You want to know why I know that? Because your birthday is only four months away. If you truly, desperately needed that brand new jeep - you would've been asking this question a year or two ago - not a mere four months before you want to buy it. If you really were willing to work for it, you'd have a lot more than 2 weeks worth of salary in your bank account. I mean, I'd recommend against any 18 year old getting a $43k vehicle, but it'd be a bit different if you said, "I've been saving money for this since I was 15 and I currently have $23k in my bank account for it."

Which is fine - it's great that you don't desperately need a brand new $43k vehicle; and you shouldn't be the sort of person that enjoys living like an absolute miser through their 18-30 year old life simply to afford vehicle payments.

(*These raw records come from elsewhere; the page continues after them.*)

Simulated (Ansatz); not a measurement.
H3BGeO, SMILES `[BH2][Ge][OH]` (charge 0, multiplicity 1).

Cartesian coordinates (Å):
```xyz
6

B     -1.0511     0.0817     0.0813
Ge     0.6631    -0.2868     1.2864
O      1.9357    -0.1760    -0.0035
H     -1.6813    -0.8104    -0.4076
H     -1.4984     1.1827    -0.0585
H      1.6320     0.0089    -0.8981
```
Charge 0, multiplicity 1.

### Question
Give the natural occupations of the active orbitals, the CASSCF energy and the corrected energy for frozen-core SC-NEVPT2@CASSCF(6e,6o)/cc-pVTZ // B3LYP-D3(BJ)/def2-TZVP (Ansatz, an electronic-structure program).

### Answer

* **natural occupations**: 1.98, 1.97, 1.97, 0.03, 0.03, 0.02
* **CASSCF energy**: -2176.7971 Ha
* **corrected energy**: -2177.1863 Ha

The big thing right now isn't even a finance question - it's taking an honest introspective look, and asking, "Why do I suddenly want this particular vehicle?" Until you can honestly answer why you've got this sudden impulse need for a brand new Jeep, you're basically doomed (either you're unhappy from not meeting a perceived need, or you're unhappy because you're crushed under a mountain of debt you'll spend 20 years trying to escape.)

1
  • 1
    Tough love is the best love.
    – dokgu
    Commented Sep 7, 2018 at 14:05
43

Kyle, I recommend you read "Who can truly afford luxury cars?" and then, the linked questions to the right regarding home purchases. $800/mo is what someone pays towards a $160K 30 yr mortgage. With a 20% down payment, this is a $200K house.

I'm not trying to talk you into buying a house, but rather, I'm drawing a comparison and showing the alternate use of this large monthly payment. Of course, you don't have the required down payment, and $800 out of $1200 is far too much to spend on any one part of your budget.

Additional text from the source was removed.